Home

Awesome

STT Service based on Kaldi ASR

This image contains a demo STT service based on Kaldi ASR and py-kaldi-asr. Try it out by following these steps.

To start the STT service on your local machine, execute:

$ docker pull quay.io/mpuels/docker-py-kaldi-asr-and-model:kaldi-generic-en-tdnn_sp-r20180815
$ docker run --rm -p 127.0.0.1:8080:80/tcp quay.io/mpuels/docker-py-kaldi-asr-and-model:kaldi-generic-en-tdnn_sp-r20180815

To transfer an audio file for transcription to the service, in a second terminal, execute:

$ conda env create -f environment.yml
$ source activate py-kaldi-asr-client
$ ./asr_client.py asr.wav

For a list of available Kaldi models packaged in Docker containers, see https://quay.io/repository/mpuels/docker-py-kaldi-asr-and-model?tab=tags .
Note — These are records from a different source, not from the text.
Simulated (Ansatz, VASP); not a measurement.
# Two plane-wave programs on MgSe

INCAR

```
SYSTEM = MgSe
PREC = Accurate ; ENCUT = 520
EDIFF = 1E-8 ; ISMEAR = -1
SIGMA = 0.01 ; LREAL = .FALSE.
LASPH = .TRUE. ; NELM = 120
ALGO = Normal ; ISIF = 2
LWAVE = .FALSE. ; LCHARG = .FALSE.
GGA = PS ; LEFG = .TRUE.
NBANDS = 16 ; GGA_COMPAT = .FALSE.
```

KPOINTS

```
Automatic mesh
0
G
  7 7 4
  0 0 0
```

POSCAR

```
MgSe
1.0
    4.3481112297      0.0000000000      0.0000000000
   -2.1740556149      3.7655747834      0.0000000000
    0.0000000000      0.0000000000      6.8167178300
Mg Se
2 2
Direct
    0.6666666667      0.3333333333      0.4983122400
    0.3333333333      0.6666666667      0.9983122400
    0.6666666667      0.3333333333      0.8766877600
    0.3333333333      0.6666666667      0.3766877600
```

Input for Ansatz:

For a description of the available models, see https://github.com/gooofy/zamia-speech#asr-models .

Docker images are named according to the format

kaldi-generic-<LANG>-tdnn-<SIZE>-<RELEASEDATE>
  1. <LANG>: There are models for English (en) and German (de).
  2. <SIZE>: Kaldi models come in two sizes: sp (standard size) and 250 ( smaller size, suitable for realtime decoding on Raspberry Pi).
  3. <RELEASEDATE>: Usually, models released later are trained on more data and hence have a lower word error rate.

The image is part of Zamia Speech.